Black Sabbath
Black Sabbath
Blu-ray
Kino Lorber
1963 / 92 Min. / 1.85.1
Starring Boris Karloff, Michéle Mercier, Mark Damon,
Written by Marcello Fondato, Alberto Bevilacqua, Mario Bava
Photographed by Ubaldo Terzano
Directed by Mario Bava
Sam Arkoff and Jim Nicholson were not generally known for their altruism but as founders of American International Pictures, they would occasionally promote films beyond the reach of most small town movie houses including Federico Fellini’s La Dolce Vita and Fritz Lang’s Journey to the Lost City. AIP released Fellini’s film unscathed but Lang’s Asian odyssey was in fact two movies in one: 1959’s The Tiger of Eschnapur and The Indian Tomb were combined—and reduced—to a 94 minute “epic” for the matinee crowd.
AIP was just as cavalier with the work of another master, Mario Bava’s The Mask of Satan. When they bought the distribution rights to that 1960 shocker, they added a new voice track, a new music score, and gave it a new name, Black Sunday. The cherry on top was the movie’s poster which was literally eye-popping: a close-up of Barbara Steele glowering next to the hypnotic tag-line: “Stare into these eyes.”
Ticket buyers accepted the challenge and Black Sunday became Arkoff and Nicholson’s favorite thing—a hit. The cost benefits were sufficient to warrant an encore and in 1963 they grabbed the director’s The Three Faces of Fear and released it as an ersatz sequel: Black Sabbath. The movie was an anthology, a trilogy of terror if you will, but AIP reworked the film for stateside audiences, reshuffling the episodes and omitting vital scenes and plot points. It had the same effect as a time-traveler stepping on a butterfly: the meaning of The Three Faces of Fear had been altered.
Though AIP simplified, softened, and surely corrupted the implications of the original, the studio also made the film more available to young movie goers with an itch for grown-up thrills—in New York it opened on the bottom of a double bill with McHale’s Navy: “Their first full-length motion picture in color!” For those kiddies, the AIP version of Black Sabbath acted as a gateway drug to European Cinema.

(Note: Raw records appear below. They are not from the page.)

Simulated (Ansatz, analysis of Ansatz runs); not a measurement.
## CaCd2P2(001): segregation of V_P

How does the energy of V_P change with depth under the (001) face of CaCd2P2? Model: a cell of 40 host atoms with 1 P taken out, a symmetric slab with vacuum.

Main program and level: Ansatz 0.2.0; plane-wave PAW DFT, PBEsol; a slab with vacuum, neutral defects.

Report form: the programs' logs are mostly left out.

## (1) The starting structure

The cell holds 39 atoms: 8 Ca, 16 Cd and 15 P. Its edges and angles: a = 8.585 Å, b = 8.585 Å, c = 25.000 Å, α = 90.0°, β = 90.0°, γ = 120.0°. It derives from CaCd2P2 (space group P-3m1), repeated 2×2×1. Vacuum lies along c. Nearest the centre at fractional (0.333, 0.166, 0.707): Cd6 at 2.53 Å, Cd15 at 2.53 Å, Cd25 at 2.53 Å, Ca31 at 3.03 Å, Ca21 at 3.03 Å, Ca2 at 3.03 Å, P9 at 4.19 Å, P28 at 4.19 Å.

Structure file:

Black Sabbath begins with host Boris Karloff speaking to us from a black void—obviously a budget-friendly setting but eerie enough to stiffen your spine. Straightaway, Karloff’s presence exposed one of AIP’s most drastic modifications, in the Italian version he was dubbed, but in stateside cinemas the great actor spoke in his own voice. And what a voice, with only a few words Mr. Karloff sets the mood; “Do you believe in ghosts?”
There is a consensus among horror movie connoisseurs that Black Sabbath‘s first segment stands as Bava’s most frightening 22 minutes. It’s a compact cautionary tale called A Drop of Water starring Jacqueline Pierreux as Helen Chester, an itinerant caregiver used to late night calls—this rainy evening she’s been summoned to the mansion of a woman known for communicating with the dead, now the old recluse has joined her allies in the afterlife and it’s up to Ms. Chester to prepare the body for burial.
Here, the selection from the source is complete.